Appendix The Basics of SQL

Structured Query Language, or SQL, is the ISO-ANSI standard data definition and manipulation language for relational database management systems. Individual relational database systems use slightly different dialects of SQL syntax and naming rules, and these differences can be seen in the SQL user guides for those systems. In this text, as we explore each step of the logical and physical design portion of the database life cycle, many examples of database table creation and manipulation make use of SQL syntax.

Basic SQL use can be learned quickly and easily by reading this appendix. The more advanced features, such as statistical analysis and presentation of data, require additional study and are beyond the reach of the typical nonprogrammer. However, the DBA can create SQL views to help nonprogrammers set up repetitive queries; other languages, such as forms, are being commercially sold for nonprogrammers. For the advanced database programmer, embedded SQL (in C programs, for instance) is widely available for the most complex database applications, which need the power of procedural languages.

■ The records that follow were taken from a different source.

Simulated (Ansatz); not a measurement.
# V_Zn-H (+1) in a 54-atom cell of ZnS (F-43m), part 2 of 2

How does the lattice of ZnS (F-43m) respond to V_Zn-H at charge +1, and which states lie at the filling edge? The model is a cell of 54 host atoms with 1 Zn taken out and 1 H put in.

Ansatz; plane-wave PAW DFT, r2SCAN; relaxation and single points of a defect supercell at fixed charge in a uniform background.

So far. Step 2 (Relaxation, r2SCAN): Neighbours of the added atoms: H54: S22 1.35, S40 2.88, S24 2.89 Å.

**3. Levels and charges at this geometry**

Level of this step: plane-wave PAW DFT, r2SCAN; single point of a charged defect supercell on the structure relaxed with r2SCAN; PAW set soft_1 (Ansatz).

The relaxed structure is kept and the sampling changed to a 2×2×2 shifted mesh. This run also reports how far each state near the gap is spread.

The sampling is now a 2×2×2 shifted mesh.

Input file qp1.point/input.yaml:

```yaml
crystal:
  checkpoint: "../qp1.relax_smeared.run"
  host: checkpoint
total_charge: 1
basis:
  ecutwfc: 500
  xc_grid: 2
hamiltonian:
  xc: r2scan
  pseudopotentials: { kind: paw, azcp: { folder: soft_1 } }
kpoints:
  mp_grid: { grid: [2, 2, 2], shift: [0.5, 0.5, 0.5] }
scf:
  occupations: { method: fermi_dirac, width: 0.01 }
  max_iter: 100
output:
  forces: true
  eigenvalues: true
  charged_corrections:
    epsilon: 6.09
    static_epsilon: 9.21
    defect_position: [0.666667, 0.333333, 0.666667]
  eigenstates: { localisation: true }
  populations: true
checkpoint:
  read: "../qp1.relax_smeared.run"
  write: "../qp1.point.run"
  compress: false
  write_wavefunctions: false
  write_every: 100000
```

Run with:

This appendix introduces the reader to the basic constructs for the SQL-99 (and SQL-92) database definition, queries, and updates through a sequence of examples with some explanatory text. We start with a definition of SQL terminology for data types and operators. This is followed by an explanation of the data definition language (DDL) constructs using the “create table” commands, including a definition of the various types of integrity constraints, such as foreign keys and referential integrity. Finally, we take a detailed look at the SQL-99 data manipulation language (DML) features through a series of simple and then more complex practical examples of database queries and updates.

The specific features of SQL, as implemented by the major vendors IBM, Oracle, and Microsoft, can be found in the references at the end of this appendix.

A.1 SQL Names and Operators

This section gives the basic rules for SQL-99 (and SQL-92) data types and operators.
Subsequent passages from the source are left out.